Ginny and Kai have grown up in the shadow of Kai’s grandmother’s fear of the cold and evil things that lurk outside her protection. They get around her disapproving glares by meeting on their building’s rooftop, where climbing roses have grown to create a secret arbor where they can meet undetected.
But when Kai’s grandmother dies and a mysterious woman named Mora arrives along with the cold and ice, Kai is somehow mesmerized by her. When Kai and Mora disappear, Ginny believes the answer to finding them and bringing Kai back lies in his grandmother’s mysterious cookbook, which has spells and charms to ward off evil and clues to fighting the snow queen.

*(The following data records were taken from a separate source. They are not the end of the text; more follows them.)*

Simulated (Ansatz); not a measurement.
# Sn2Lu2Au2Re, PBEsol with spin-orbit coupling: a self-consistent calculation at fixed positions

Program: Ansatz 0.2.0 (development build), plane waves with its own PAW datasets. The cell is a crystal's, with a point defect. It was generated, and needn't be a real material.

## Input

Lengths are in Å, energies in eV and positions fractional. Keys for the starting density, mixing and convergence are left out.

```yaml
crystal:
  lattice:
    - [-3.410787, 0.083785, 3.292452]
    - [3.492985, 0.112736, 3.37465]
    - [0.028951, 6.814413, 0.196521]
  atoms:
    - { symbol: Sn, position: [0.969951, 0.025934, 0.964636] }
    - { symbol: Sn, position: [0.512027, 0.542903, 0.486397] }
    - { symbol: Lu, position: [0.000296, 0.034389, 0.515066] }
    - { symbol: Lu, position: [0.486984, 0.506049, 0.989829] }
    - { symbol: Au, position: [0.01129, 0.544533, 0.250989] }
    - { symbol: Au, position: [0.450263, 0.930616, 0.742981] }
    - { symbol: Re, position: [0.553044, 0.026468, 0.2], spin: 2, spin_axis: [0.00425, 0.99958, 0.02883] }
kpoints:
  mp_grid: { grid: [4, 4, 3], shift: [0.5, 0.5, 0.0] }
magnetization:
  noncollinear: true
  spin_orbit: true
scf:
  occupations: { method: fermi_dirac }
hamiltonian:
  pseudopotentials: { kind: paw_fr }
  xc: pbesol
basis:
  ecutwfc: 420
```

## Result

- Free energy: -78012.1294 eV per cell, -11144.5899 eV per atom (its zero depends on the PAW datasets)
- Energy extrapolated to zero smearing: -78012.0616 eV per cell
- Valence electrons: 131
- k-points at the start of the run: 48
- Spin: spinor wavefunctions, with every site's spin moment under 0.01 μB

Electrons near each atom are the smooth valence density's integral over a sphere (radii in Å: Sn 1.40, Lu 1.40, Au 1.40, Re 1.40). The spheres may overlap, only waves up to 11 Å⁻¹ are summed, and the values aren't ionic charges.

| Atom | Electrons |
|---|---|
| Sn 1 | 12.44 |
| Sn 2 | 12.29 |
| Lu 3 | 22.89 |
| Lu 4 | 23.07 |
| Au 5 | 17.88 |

Cold Spell by Jackson Pearce is a modern re-imagining of Hans Christian Andersen’s tale “The Snow Queen.” Ginny’s odyssey takes her from the streets of Atlanta north into Tennessee, Kentucky and Minnesota. Tracking Mora she follows the bitter cold that trails where the snow queen hopes to hide. In Ginny’s travels she meets up with people who help her in her quest—a wealthy couple and a group of “travelers” who already know about the magical creatures Ginny is only just learning of. The cold Pearce describes has a tendency to get into your bones, so you may want to keep a cup of hot chocolate handy to warm yourself up as you read.
The story addresses issues of love, tenacity, courage, finding friendship in unlikely places, and having the strength to be yourself. I recommend it for mother-daughter book clubs with girls aged 14 and up.
The publisher gave me a copy of this book in exchange for my honest review.